COMMUNITY
NEWS
JOANNE INGRAM ~ Cronkite News Service~
11/23/2011
More than half of Arizonans support switching from partisan primaries
to a nonpartisan ballot that would send the highest-polling candidates
on to the general election regardless of party affiliation, according
to a poll released Monday by a public policy research group.
Bruce Merrill, poll director and senior research fellow at Arizona
State University’s Morrison Institute for Public Policy, said the
results show that Arizonans are ready for a change.
“It’s an attempt really to get away from the overrepresentation of
ideologues in the Legislature,” Merrill said in a phone interview.
The poll found that 58 percent of Arizonans favor such a system, while
33 percent oppose it and 9 percent are uncertain.
Under Arizona’s current system, Democrats and Republicans vote in
their own party’s primary and independent voters must choose a party’s
ballot if they want to participate.
Merrill said that because few Arizonans vote in primaries the most
extreme candidates from either side often move forward to the general
election.
“What people don’t realize is the majority of all of the electoral
outcomes are determined in primary elections,” he said.
The poll of 600 Arizonans was conducted last month. Fifty-nine percent
of those surveyed live in Maricopa County, 17 percent in Pima County
and 24 percent in other counties. The sampling error is plus or minus
4 percentage points.
A group calling itself the Open Government Committee wants Arizonans
to decide whether to switch to what often is referred to as an open
primary, meaning the top two vote-getters would move forward in a
runoff election if neither receive the majority vote.

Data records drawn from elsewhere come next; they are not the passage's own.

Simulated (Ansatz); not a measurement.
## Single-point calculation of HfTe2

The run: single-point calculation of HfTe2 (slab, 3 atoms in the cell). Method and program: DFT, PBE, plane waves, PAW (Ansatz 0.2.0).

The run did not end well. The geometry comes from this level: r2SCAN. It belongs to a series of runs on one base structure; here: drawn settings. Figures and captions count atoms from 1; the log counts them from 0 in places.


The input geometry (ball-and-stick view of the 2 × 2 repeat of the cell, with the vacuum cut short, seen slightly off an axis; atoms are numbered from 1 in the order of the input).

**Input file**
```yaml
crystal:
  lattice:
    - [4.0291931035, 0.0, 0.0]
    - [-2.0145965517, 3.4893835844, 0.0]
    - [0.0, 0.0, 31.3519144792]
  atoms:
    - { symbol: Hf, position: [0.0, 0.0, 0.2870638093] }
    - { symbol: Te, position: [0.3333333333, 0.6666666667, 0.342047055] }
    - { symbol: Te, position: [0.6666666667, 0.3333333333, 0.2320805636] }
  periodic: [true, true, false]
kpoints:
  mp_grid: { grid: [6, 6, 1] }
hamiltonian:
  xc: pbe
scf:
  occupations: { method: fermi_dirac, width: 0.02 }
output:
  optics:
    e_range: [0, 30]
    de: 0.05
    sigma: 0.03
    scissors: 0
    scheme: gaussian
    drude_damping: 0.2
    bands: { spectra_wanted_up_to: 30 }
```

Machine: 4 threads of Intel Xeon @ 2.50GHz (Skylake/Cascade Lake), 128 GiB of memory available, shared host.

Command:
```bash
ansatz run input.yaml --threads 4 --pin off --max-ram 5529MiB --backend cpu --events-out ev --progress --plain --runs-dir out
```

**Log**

Paul Johnson, former Phoenix mayor and the group’s chairman, said
this poll mirrors feedback he’s heard consistently on changing the
system.
“I’m pleased to see Bruce Merrill’s poll confirm what we already know,”
he said in a phone interview.
Johnson’s group recently filed an initiative called the Open Elections/Open
Government Act. It needs 259,213 signatures by July 5 to make the
November 2012 ballot.
Similar systems have been in place in Louisiana since 1975 and in
Washington state since 2008, and California voters approved an open
primary measure in 2010.
Jennifer Johnson, a spokeswoman for the Arizona Democratic Party,
said the party doesn’t take an official position on open primaries,
adding that whether such a system would work in Arizona “remains to
be seen.”
A message left with the Arizona Republican Party wasn’t returned by
late Monday afternoon.
Other findings:
• Women were more supportive of a nonpartisan primary than men, with
64 percent saying they would stand behind the system, compared with
49 percent of men.
• Among Republicans, 58 percent supported nonpartisan primaries, 37
percent were opposed and 5 percent weren’t sure.
• Among Democrats, 52 percent favored the idea, 36 percent opposed
it and 12 percent weren’t sure.
• Among independent voters, 67 percent favored the idea, 27 percent
opposed it and 6 percent weren’t sure.